Who is the real oppressor of Gaza women’s rights?

22 July 2011
 
The fate of family members in Israeli prisons is of greater importance to women in Gaza than the “right” to ride a motorcycle.(Wissam Nassar/Maan Images)
Recently, I was at a meeting with a foreign diplomat who wanted to hear about the problems that young people in Gaza face, and hear our suggestions for how the international community can lend a helping hand.
We were a group of seven young people of different professions and backgrounds. The hour and a half discussion touched on topics such as problems resulting from the Hamas-Fatah division and the lack of sport facilities in Gaza. Toward the end of the discussion a particularly quiet young woman in the group decided to speak out.

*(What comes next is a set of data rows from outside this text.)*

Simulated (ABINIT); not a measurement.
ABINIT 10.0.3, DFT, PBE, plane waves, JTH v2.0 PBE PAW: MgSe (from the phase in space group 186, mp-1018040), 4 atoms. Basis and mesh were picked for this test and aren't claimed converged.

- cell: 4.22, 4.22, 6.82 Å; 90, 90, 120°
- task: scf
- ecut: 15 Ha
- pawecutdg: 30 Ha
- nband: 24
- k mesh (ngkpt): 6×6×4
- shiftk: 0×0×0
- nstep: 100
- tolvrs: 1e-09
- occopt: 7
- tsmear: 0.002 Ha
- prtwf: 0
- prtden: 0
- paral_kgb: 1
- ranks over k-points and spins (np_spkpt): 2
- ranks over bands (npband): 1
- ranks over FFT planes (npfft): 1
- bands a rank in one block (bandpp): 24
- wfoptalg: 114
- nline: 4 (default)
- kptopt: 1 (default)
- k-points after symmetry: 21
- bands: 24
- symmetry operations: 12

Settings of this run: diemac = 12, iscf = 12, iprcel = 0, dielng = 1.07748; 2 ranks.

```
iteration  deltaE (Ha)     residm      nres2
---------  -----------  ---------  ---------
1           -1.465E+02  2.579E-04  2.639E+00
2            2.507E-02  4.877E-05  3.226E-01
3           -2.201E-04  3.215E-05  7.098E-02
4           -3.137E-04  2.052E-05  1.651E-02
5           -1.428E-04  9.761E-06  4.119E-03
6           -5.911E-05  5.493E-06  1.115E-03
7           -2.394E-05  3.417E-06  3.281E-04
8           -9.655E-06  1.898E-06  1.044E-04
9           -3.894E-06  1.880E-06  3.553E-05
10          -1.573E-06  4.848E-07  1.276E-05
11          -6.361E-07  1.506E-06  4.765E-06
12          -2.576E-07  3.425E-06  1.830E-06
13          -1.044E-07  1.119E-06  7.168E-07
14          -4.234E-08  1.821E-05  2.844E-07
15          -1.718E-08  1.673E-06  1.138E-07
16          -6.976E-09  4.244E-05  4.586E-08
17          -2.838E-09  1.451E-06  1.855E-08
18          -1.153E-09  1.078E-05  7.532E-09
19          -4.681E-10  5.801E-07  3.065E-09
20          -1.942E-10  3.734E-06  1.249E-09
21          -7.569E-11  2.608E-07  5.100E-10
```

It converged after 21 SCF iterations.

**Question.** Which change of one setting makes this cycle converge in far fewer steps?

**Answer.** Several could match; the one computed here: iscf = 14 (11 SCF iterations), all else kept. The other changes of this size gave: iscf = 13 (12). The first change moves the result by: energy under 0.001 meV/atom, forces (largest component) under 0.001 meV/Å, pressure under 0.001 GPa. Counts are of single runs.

As a young woman in Gaza, I face a real problem.” Eagerly waiting for her contribution, I was expecting her to say that despite their higher university enrollment and success rates, young women in Gaza find very few job opportunities, for instance. “I am not convinced by the hijab [headscarf], but I cannot take it off.”
While this comment left the rest of the now embarrassed group trying to figure out a quick way to solve the mess, the look on the diplomat’s face signaled that she had just had an epiphany. The diplomat suggested that the international community she represents come to Gaza and teach its Hamas-suppressed people, particularly women, about their rights.

The story of our life: the White Man (and Woman) come to Palestine to teach us about our rights, while supporting the very entity that is continuously depriving us of them. In Gaza, add to that blaming the deprivation on the local government, and taking the burden off the real cause of this deprivation: Israel’s siege and occupation.

After the discussion was over, I spoke to the girl who made the comment, reminding her that the Hamas government does not ban girls from not wearing the hijab. If she comes from a conservative family or lives in a conservative area of the Gaza Strip, it’s not the government’s fault, and the foreign diplomat did not need to hear about it.

There’s a fine line between our mildly conservative traditions and the rules that Hamas imposes on our society, and the two need not be mixed for the sake of our image.

Yet, no matter how hard we try or how vocal we are, international media will always focus on personal issues that are not representative of the public to describe a “problem” faced by the general population. Why? It is because the issue of women’s rights in particular is such a sensitive one and using it is guaranteed to evoke anger or sympathy in the heart of the listener, regardless of the logic behind the argument.

For instance, a few months ago, a “unique” story was covered by several major news agencies that described the harshness of the Hamas regime in Gaza by stating that women in Gaza are not allowed to ride motorcycles.

This spurred a lot of talk and media attention among the good-hearted international media community, so very concerned about the situation of women under the Hamas government in Gaza.

But did any of these media agencies care to ask even as few as ten women in Gaza what they thought of the “right” to drive motorcycles? No, because they know that these women, who really have no time to spare on such needless matters, would have ridiculed them. The women would be more wiling to discuss real issues that matter to them, such as women in Israeli jails, poverty, lack of adequate health care, lack of education and job opportunities that are mainly attributable to the Israeli occupation.

Instead, international media decide to focus on mundane, yet “attractive” issues that affect very few women in Gaza, but that do a good job in ruining the image of Gaza and of Hamas. Real issues do not matter. Put aside issues that are caused by the occupation — we already know those, we are told. Tell us about problems caused by the Hamas government.

A year after the Hamas government imposed a law banning women from smoking water pipes in public places in Gaza, international media agencies still raise the issue when they cover the situation of women, even though the law was cancelled. And recently, news about banning male hairdressers from styling the hair of women has made headlines all over the world even though the issue is limited to hairdressers themselves and their customers, not the whole female population of the Gaza Strip.

I am against political affiliations, which is why my first and only affiliation is with Palestine and the Palestinian cause, not Fatah, Hamas or any other faction.

But I cannot stand the hypocrisy of international media in exploiting a subject as sensitive as women’s rights to lift the burden off of Israel’s shoulders.

When will the world understand that the deterioration of the situation of women in Gaza over the past four years is not solely attributed to Hamas’ control, but mainly because of the Israeli siege, which tends to be left out in such discussions? I take pride in saying that Gaza in particular and Palestine in general is one of the few places in the world where women and men enjoy equality in rights — or rather equality in the lack thereof.
Indeed, Israel implements excellent standards of affirmative action in making sure that both men and women are equally deprived of their most basic human rights, so please stop attributing the results of this deprivation to others whose role in the grand scheme of our lives is marginal.